BUT NO ONE TOLD MR. HARIRI
THAT HE NEEDED TROOPS
But no one told Mr. Hariri that Syrian influence in Lebanon will not recede without troops on the ground. And we don't have the troops; they're busy with one insurgency, and will move on to others in the years to come. And the French obviously were not up to making in Lebanon the same mistake the Americans made in Iraq. Some advisors Mr. Hariri had!! How, you may ask, did this man and his advisors make the mistake of trusting the Americans and the French?

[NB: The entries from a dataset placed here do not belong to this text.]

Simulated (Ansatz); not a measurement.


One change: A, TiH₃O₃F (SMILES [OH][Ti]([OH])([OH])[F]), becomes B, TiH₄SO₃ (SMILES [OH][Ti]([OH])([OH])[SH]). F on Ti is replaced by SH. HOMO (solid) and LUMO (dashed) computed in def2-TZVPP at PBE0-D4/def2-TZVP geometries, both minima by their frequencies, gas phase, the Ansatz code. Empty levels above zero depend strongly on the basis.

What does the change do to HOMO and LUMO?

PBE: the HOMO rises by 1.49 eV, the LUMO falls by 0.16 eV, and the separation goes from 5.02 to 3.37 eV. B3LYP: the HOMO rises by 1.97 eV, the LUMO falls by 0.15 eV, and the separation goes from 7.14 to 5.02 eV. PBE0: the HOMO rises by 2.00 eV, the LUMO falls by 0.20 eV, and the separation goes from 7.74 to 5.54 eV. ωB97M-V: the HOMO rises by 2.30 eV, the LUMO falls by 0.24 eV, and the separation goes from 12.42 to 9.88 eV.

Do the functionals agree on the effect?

The answer: Hariri wanted the Syrians out of Lebanon and looked to France for help. American and French sophomores (probably with help from their local WOGs) got together and devised a policy to help him--the French to please the Americans and Hariri, and the Americans to force Syria to cooperate in Iraq and put an end to Hezbollah. These sophomores know that Arab leaders listen avidly to Westerners, however mediocre they are. Mr. Hariri was no different, probably. Not to mention that Lebanese leaders have historically been masters at misreading the geo-political map. A tragedy was bound to happen.
HEGEMONY REVISITED:
PUT ALL ARAB REPORTERS ON THE
PAYROLL SO THEY'LL GIVE US THE SPIN
THE BUSH PEOPLE WANT US TO HEAR
We are definitely gaining hegemony in the Middle East; that is, if hegemony is measured by how many Arab reporters and "experts" are now on our payroll. That number SPC suspects has gone into the stratosphere. The awful repercussion of this phenomenon is that it robs us of objective advice.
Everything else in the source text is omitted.